Veteran engineers and techs offer hard-earned tips, nuggets, and tidbits regarding cable care, use, storage, and more that they've cultivated over the years.

By PSW Staff May 1, 2018

Credit: Adam Finlayson

We’ve featured numerous articles over the years looking at both best practices and effective techniques with cabling and interconnect. This time out, however, we decided to do it a bit differently, reaching out to several veteran engineers and techs (many of whom are regular contributors to PSW/LSI) for their hard-earned tips, nuggets, and tidbits regarding cable care, use, storage, and more that they’ve cultivated over the years. Here are their responses.

Wrapping & Storage

Ethan Winer: The “right” way to wind up microphone cables for storage is always good for starting a fist fight. I prefer neatly rolled with no kinks, and for permanent installs I make sure both ends of every cable are clearly labeled.

Andy Coules: At one of the venues where I work, I noticed that the rectangular plastic crates used to store the XLR cables seemed to get thrown around a lot and ended up broken, usually around the bottom corners, so I sought a better solution. I found it at the hardware store in the form of a plasterers’ bucket – a strong and sturdy round bucket, which is perfect for storing and transporting coiled cables.

Chris Huff: Use electrical extension cord reels to store cables by length. This way, it’s easy to strike a stage and reconfigure it using the shortest cables necessary.
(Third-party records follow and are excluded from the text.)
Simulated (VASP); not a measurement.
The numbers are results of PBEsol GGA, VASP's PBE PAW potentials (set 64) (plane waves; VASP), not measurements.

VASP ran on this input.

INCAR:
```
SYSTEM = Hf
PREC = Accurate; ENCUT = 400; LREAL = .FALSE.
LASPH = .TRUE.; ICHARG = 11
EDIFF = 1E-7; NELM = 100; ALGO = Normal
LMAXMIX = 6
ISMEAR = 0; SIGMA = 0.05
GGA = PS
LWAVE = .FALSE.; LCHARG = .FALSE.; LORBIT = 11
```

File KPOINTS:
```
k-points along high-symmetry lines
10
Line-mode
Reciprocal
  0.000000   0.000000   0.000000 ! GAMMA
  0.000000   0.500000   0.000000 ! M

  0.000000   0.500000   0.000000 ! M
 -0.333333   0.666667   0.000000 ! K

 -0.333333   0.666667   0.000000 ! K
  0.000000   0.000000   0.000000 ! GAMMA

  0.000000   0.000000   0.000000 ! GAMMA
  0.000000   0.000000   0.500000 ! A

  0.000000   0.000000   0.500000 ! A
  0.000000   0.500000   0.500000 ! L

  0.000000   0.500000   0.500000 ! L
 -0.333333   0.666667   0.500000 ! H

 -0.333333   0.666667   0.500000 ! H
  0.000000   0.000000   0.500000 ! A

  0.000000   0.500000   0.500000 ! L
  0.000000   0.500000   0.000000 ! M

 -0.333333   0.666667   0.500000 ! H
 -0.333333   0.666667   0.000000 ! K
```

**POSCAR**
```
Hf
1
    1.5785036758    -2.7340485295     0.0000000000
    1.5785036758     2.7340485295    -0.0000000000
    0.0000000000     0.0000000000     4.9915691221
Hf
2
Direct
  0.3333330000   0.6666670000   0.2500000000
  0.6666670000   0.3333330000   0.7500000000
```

Andy Coules: I’ve always disliked the common practice of using electrical tape to secure cables – it’s wasteful, creates mess and results in the affliction of “gigfoot” (i.e., finding various bits of tape stuck to the bottom of your shoes). So I’ve gotten into the habit of always using reusable plastic cable ties. They’re an efficient and cheap way to keep all the cables tidy (a packet of 100 usually costs less than $10).

A Whirlwind Medusa Elite complete with Pig Bag to protect the fanout.

Mike Sokol: You’ve got to love the jargon in pro audio. For example: “Pigbag, Snake or Fanout.” What does that even mean? Most of us know that Snake is a multi-channel cable typically with 6 to 48 channels, and that a Fanout is the end with individual XLR connectors split out on separate wires, but about Pigbag? It’s a bag to cover the pigtails, those same fanout XLR plugs (at least that’s my guess as to what the name is derived from).

We used Crown Royal bags back in the day, but now you can purchase an “official” Pigbag from Whirlwind to keep XLR connectors clean and dry even when they’re being dragged through the mud at an outdoor festival.

Jonah Altrove: Cable Wrapping 101 – Cables are made on big reels, so they naturally have a bit of curve to them. If you roll the cable between your thumb and forefingers as you wrap it, you will find it tends to wrap itself. If a cable has been improperly wrapped in the past, it can take a few “training” wraps before it starts to lay nicely. Avoid forcing turns into the cable; it will last longer.

Jonah Altrove: Cable Wrapping 201 – Although it has many detractors, I’m convinced that “over-under” or “the roadie wrap” is the ultimate wrap method. You start like a regular wrap, except every other wrap goes in the other direction and is placed behind the coil in your hand.

A very clean, professionally cabled rack, put together by Sound of Authority (SOA) for the Jones Convocation Center at Chicago State University.

This method avoids ever putting a full turn in the cable, and it will unwrap smoothly when given a gentle toss or tug. No spirals!

What I’ve found is that the people who despise the over-under method don’t do it correctly: if you don’t put the backward wraps behind the coil in your hand, you’ll create knots every 3 feet or so when you unwrap the cable. This is annoying, and it’s the reason why a lot of people don’t use this method. But once you get used to doing it right, it’s awesome.

Andy Coules: Multi-core and Cat-5/6 cable often come on a drum that can be unwound to provide the required length of cable for the job, and there’s an inexpensive way to apply the same technique to XLR cables. Just visit the garden department of the local hardware store and get a garden hose cable reel. From there, all that’s needed: attach the first cable, reel it in and then connect the next XLR – female to male – to the first cable and reel it in, continuing the process until there’s enough cable for the job. It’s a great way to neatly store and transport a large number of XLR cables quickly and easily.

Chris Huff: Mark cables for length by using colored tape on each plug or use a Sharpie to write the length on the tape (i.e., 10, 15, 25 feet, etc.).

Jonah Altrove: Don’t ever use the cable itself to tie off the finished wrap. This puts stress on the cable near the connectors, which we all know is the most common failure point as it is. Use cable ties or theatrical tie line. They’re cheap!